They stood at center ice with the Stanley Cup above their heads one more time, just as they did 10 years ago under very different circumstances. Mike Commodore wore his famous robe. Doug Weight and Kevyn Adams lifted the Cup without the pain of wounded limbs this time.
Rod Brind’Amour spoke for those members of the 2006 Carolina Hurricanes who joined him this weekend to celebrate that triumph, and his words carried the weight not only of then but now.
“As an organization, you can’t live in the past, but you have to look back at the successful past because it gives you a blueprint for the future,” Brind’Amour said, the captain of that team and an assistant coach of the current one.
For the fans in attendance Saturday night, those memories of the Stanley Cup remain as fresh as ever. For many of the current players who sat on the bench and watched the ceremony, 2006 is a hazy blur, buried somewhere in the back of their minds. They were children then, hockey fans to be sure, but with no connection to the team for which they would one day play.
“I don’t know if I remember it, or I’ve just seen so many replays,” said Jeff Skinner, who was 14 when the Hurricanes won the Cup.
It seems that way for everyone now. So few highlights have been created to replace, or at least supplement, all of those from 2006 that remain in heavy rotation.
So how do the Hurricanes get back there? They may never win another Stanley Cup, but surely there’s a path back to relevance, back to prominence?
There is, but it won’t be easy. The men in charge – owner Peter Karmanos and general manager Ron Francis – will have to make tough decisions. What they decide will determine whether 2006 remains an aberration or becomes just another chapter in a proud, if short, history of hockey here. That’s how it looked in 2006, coming off playoff appearances in 1999 and 2001 and the run to the Stanley Cup finals in 2002. Now, it has never seemed farther away, even if this weekend’s reunion brought it all back.

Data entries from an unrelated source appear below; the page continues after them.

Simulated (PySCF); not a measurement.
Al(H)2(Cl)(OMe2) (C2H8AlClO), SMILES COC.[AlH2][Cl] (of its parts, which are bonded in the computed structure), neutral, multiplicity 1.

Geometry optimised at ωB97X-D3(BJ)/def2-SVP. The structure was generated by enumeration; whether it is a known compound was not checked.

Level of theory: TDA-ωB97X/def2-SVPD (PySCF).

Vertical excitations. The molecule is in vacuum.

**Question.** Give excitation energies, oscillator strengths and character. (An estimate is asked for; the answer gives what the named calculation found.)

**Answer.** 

It was impossible to shake the collision of then and now, perhaps no more than when New York Islanders assistant coach Doug Weight hugged Cam Ward, his 2006 teammate and Saturday’s starting goalie for the Hurricanes, then skated directly to the visiting bench.
And yet even as the present intrudes upon the sepia-tinted glow of glories past, this weekend demonstrated how this remains a slumbering hockey market that can reawaken, given the right encouragement. It’s only a question of whether that encouragement will be forthcoming, either in the form of a franchise sale that brings in new owners with a new commitment to the market (the best-case scenario) or a trade-deadline fire sale that continues the influx of desperately needed talent.
There are only 12 players on these current Hurricanes who have even appeared in a playoff game. They live among so many reminders of 2006 in the Hurricanes’ dressing room. The players can’t help but see them as they go through their day-to-day business.
“You walk around and you see (Cam Ward) on the wall or (Eric Staal) on the wall,” said Chris Terry, who was 17 and playing junior hockey in Michigan in 2006. “Chad LaRose was really good that season. To some extent, what you see in those pictures, you can’t really replicate that. But you can use it as motivation, what kind of team we could be. We’re not disconnected from it. That’s the tradition here, winning the Stanley Cup.”
Let these flashbacks to 2006 serve as a reminder that it can be done, that with the right leadership, it should be done – if not another Stanley Cup, at least playing for it on a regular basis.